The Newark Museum of Art was established in 1909, now the state’s largest, housed in a dramatic structure that is a photo op in and of itself, with wonderful arch formed details on the front of the building. Your Digital Photo Academy instructor will advise you on various approaches to capture this structure, ranging from an acute angle/worm’s eye view featuring the edge of the roof as it slices into cloud formations of the sky above or a straight on shot, accessorized by adjacent landscaping, bushes, objects, outdoor stairs, bordering buildings and even individuals set to convey a scale of human presence.
The some spots the interior space is bathed in natural light to allow instruction of capturing window adjacent images that render sweet light streaming in to enhance the beauty of statues, paintings, antiquities, and people as well. You will practice composition techniques such as the Rule of Thirds to add drama to a portrait of a visitor admiring a display, shot to create a balance between the individual, (s) and the sculptures, murals, paintings, photographs and glass displays.
Other composition strategies, such as layering, symmetry and leading lines can transform the chaos of a room, filled with a dizzying abundance of disparate items into a photo laid out in an orderly fashion charming the viewer into a visual game, eye hopping from one piece to the next, in and all around within the frame of the image.

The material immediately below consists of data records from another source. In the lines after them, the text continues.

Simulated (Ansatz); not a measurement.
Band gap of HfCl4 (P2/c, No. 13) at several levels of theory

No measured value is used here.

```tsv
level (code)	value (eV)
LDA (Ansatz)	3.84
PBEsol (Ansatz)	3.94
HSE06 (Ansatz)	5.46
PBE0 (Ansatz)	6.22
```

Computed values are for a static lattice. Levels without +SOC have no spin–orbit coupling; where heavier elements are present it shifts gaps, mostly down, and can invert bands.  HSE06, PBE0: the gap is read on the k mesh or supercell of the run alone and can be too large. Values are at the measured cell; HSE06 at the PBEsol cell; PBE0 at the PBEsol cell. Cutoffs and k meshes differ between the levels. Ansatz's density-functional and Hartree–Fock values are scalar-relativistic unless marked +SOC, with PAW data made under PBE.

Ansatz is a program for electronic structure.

There is also the opportunity to develop photographic approaches, which accommodate challenging, ambient lighting conditions to a found in a variety of colors of walls, design flourishes and graphic patterns of the collection of galleries and hallway floorings. These photo lessons will take place while you are enjoying the impressive collections of American art, decorative arts, contemporary art, as well as works from Asia, Africa, the Americas, and the ancient world.
You will be taking photographs of the 110-year-old museum’s most significant holdings, a collection of Tibetan art, recognized as one of the most significant in the Western Hemisphere, plus its collection of American art from the colonial era, the 19th century Hudson River School of painting as well as more modern pieces by Edward Hopper, Georgia O’Keeffe and others. There are photographic layouts to best capture any collection mounted on the walls, hanging from the ceiling and on display in the interior space of the room. Your instructor will help you integrate all of the room’s content into a singular image and get a sense of what the curator’s thinking might have been which resulted in how the room is put together.